8/10
The Birth of a Notion...
8 August 2019
... the gag!

The Lumiere brothers didn't just invent cinema, an art without which IMDb wouldn't exist, they reinvented the gag, an art (yes, an art) without which the French expression "Sprinkler Sprinkled" wouldn't exist, not to mention... cinematic comedy, you know... Chaplin, Keaton, Lewis, Carrey etc... if laughter could be counted in royalties, well, there's always a little cent owed to that seminal piece of celluloid from 1895.

The joke is as old as the Lascaux paintings: a man is watering his garden, a naughty boy steps on the hose and... I won't spoil the ending, I know what goes after is a joke even someone with a QI lower than his shoe size would guess. Still, it works. And we laugh. You know what? Because the essence on the joke doesn't lie on its premise but on the anticipation, the second of the three-act structure. Set-up. Anticipation. Punch-line.

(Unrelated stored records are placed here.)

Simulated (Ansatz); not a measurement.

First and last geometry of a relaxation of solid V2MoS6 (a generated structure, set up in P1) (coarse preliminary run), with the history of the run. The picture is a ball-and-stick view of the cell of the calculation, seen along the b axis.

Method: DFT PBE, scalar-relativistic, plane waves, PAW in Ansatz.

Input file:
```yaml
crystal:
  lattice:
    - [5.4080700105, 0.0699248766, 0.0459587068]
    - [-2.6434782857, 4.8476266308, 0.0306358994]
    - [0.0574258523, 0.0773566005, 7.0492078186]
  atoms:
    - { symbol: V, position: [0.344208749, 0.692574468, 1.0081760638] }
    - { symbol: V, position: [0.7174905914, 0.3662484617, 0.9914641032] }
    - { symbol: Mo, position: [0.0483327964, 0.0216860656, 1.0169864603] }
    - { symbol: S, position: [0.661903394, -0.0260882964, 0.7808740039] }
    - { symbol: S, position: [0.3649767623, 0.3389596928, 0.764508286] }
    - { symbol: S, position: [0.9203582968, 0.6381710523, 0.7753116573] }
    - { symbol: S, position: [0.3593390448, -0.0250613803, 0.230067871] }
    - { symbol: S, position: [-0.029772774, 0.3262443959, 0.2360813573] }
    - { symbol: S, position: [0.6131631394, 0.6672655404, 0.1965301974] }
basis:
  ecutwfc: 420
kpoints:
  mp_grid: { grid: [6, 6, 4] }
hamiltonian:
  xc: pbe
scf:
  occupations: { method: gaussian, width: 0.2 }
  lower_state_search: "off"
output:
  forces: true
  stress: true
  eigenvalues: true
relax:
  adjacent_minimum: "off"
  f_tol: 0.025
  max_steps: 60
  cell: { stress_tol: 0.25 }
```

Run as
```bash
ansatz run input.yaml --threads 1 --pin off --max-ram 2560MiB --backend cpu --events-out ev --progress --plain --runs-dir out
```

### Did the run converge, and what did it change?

We know the punch-line, which weakens the comedic effect a bit, but we enjoy it nonetheless because the anticipation prepared us for the laugh, if the predictable outcome happens, we're happy because it satisfies our intellect somewhat, comedy appeals in an intellectual way you know... of course the gag doesn't reinvent the wheel but how can you get a twist on that story anyway?

So, what we've got here is the shortest but the most primitive comedy ever, a short intended to make its targeted people laugh, maybe we grew too sophisticated not to appreciate that kind of humor but I dare even the most skeptical one not to let a little chuckle slip. Sure, this is no Chaplin or Keaton but this is comedy in its rawest form and the Lumière brothers got it right, all you've got to do is toy with your audience's anticipation, whatever will happen will happen and will make them laugh...

There's no need to get over-analytical in a ''sprinkler-sprinkled' short, let's just say the film has one merit: it proved that the silver screen needed to provide one emotion and the most universal one, the one that could work with that initial format: laughter, and that it happened so shortly after the first film ever proves how essential comedy was to a Boeotian audience.

It's one thing to show a train arriving or workers going for lunch, but a comedy has one edge over any filmed stuff: it tells a story.

Set-up, anticipation/ action, punch-line, maybe in this simple trilogy, you've got the seeds that planted the art of storytelling, comedy as the essence of film-making. One of the reasons Chaplin is the most emblematic figure of cinema is that three out of the four pillars that made the foundations of cinema is comedy, and "The Sprinkler Sprinkled" constitutes the birth of the visual gag.

The film might even be the first to have an official "villain" even if it's a little prankster and he gets his comeuppance in the end, so even this limited range of plot points, there's an Aesop after all.

Simple but essential...

(a short review maybe, but what did you expect for a 30-second short?)